A survey team from the National Weather Service says it appears that it was 80 mph straight line winds, not a tornado, that caused damage in northern Pickaway County Sunday.
"What we're looking for in the damage is conclusive evidence of tornadic damage, rotation. Not seeing that today," said Seth Binau, a meteorologist with the National Weather Service in Wilmington.
Sherman Sawbel lost the roof of his home to the storm. He went to his bedroom to read the newspaper by flashlight after the electric went out. That's when the winds hit.
"Sounded like a buzz saw hit the top of the building and all the bricks started flying, the dust started flying," he said.
Sawbel dove to the floor to avoid the flying debris. He wasn't hurt, but he's pretty sure the home, which was built in 1889, won't be saved.
"It's almost like you were in a war and you come under a mortar attack. You might have the same reaction," he said.
Binau says the surveys that determine what caused the damage don't really change what happened.
"For the people that are affected it doesn't really matter to them. What matters to them is that they lost personal belongings, and you feel bad for them," he said.
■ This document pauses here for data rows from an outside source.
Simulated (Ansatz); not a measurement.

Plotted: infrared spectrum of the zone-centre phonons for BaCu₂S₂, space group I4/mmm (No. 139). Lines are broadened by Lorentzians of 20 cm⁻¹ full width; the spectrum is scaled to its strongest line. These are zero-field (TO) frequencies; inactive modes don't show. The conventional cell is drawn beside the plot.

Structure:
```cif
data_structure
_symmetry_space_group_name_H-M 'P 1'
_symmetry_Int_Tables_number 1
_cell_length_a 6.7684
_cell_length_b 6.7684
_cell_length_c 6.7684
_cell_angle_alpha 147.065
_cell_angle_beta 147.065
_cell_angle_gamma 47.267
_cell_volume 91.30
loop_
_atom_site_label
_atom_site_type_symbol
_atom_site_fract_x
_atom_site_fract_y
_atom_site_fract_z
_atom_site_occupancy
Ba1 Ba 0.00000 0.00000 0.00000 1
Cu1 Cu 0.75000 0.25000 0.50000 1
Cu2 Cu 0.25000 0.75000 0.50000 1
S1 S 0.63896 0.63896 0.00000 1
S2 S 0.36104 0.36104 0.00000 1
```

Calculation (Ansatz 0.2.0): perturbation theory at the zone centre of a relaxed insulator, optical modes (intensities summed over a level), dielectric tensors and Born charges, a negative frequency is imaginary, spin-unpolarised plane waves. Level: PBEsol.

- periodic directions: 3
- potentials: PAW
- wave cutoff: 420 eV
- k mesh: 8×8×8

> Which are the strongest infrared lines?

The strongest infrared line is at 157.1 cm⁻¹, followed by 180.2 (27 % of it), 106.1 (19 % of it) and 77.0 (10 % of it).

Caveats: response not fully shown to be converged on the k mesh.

Forecasters are getting better at throwing up red flags when severe storms are possible. Binau notes that late last week alerts were going out that severe storms were possible Sunday. By Sunday morning there were warnings that a widespread severe weather outbreak was likely.
"You get that out there and let people start making their plans ahead of time so that when warnings do come, whether they are severe thunderstorm warnings or tornado warnings, people know that bad weather is coming, when they get the warning they can take action," he said.
There were no reports of injuries in the Wilmington forecast area, which includes most of southwest and central Ohio.